Is it normal to feel this way in this situation?
So this story is fairly complicated. For obvious reasons I'll make up names to call my best friend and so on. So I dated this girl, Jill, for about 2 years. We broke up mainly because we were just growing apart and getting tired of each other. There were no hard feelings and we became best friends. It's been a few years since we broke up and this past summer, our feelings for each other grew. However there was another guy who she likes, Bill, who she previously dated before.
Bill is better looking and more outgoing than me, but from what I've heard (from Jill and her friends) I was clearly a better boyfriend. Throughout the summer, Bill and Jill were kind of going out but not really. Once summer ended, I became busy with work and school so I didn't hang with her much.
One night on the phone, after a long talk about her being jealous over some girl I knew, it was revealed that she liked me more than just a friend. Me being an idiot never saw that all summer. I told her that I also loved her. Everything ended happily right? No. This conversation happened a few weeks after Bill and Jill started to get serious. So they broke up? Nope. I told her to do what she had to do with Bill whether it took one week or a few months. I felt that it wasn't fair to Bill to just do that.

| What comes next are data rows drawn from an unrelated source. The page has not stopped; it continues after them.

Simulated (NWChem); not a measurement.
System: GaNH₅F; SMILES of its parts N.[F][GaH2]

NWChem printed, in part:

It's been a couple of months since then and we're still best friends. My problem is that I can't stand them being together. It's not that I don't like Bill or I'm jealous, it's just that I'm afraid of losing her. She could easily stay with him for a long period at which point I wouldn't be able to take it. I could wait a few months but there's a point where enough is enough. She said she wanted to go out with me a couple months ago, what happened? I'm not trying to come off as mad or anything, just sad and worried. I know we love each other and I would do anything for her. I don't know sometimes I feel that she thinks that she can just run the course with Bill and once that's done, I'll be waiting for her. I feel kind of used, but is that just a flawed way of thinking or my instincts?
P.S. I feel awkward asking for peoples' opinions online but whatever.